Whether you’re just starting to build a framework for a more diverse and inclusive work force, or trying to bring new energy and relevance to a longstanding program, you don’t want to leave success to chance. With a few strategic steps, careful planning and buy-in from the top, however, your company or law firm can fashion a diversity program that does more than pay lip service to the concept.

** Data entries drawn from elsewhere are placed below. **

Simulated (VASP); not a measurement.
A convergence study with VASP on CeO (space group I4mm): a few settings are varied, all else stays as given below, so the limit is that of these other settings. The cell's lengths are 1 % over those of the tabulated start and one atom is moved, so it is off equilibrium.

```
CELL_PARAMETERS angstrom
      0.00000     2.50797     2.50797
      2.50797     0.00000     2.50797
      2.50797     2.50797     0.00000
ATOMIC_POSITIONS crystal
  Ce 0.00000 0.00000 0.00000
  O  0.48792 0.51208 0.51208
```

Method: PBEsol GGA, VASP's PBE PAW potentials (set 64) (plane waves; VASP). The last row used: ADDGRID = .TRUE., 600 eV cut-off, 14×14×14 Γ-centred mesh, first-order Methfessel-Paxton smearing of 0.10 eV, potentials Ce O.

Here’s one suggested pathway:
Take the Temperature
The first step in starting or enhancing a diversity and inclusion program is taking the temperature — figuring out where your company or law firm is on its diversity and inclusion journey and then deciding where you want to be. This is often done by creating a Needs Assessment or Climate/Engagement Survey, an instrument that can be administered electronically and confidentially. The survey asks vital questions of the key stakeholders in your organization, ranging from cultural questions (e.g., Do people respect each other?) to questions covering the major components of your business, such as recruitment, hiring, engagement, promotion, marketing and professional development/training opportunities.
Don’t just do a survey and stop. You will lose credibility and trust. Analyze the survey results, prepare an overview/summary of the results, and then begin the process of communicating and presenting those results to key constituents. Seek their input in creatively and effectively addressing the issues and reinforcing the strengths that arise in the survey. Ensure that there is a budget for diversity and inclusion initiatives separate and apart from any other budget or department. This will be necessary for future planning purposes as noted in the next step.
Plot a Path Forward
Treat diversity and inclusion as an important strategic imperative. Many diversity and inclusion initiatives lose credibility when the focus is on activities (e.g., planning parties, cookbooks, or speakers to celebrate Cinco de Mayo, Black History Month, etc.) instead of on where it should be — impact. Leaders in law firms and companies are demanding that initiatives impact the career outcomes of their diverse lawyers and help the law firm or company achieve competitive advantage. This is especially the case because law firms and companies are operating at a time of unprecedented change and challenge within their industries and in the overall global marketplace.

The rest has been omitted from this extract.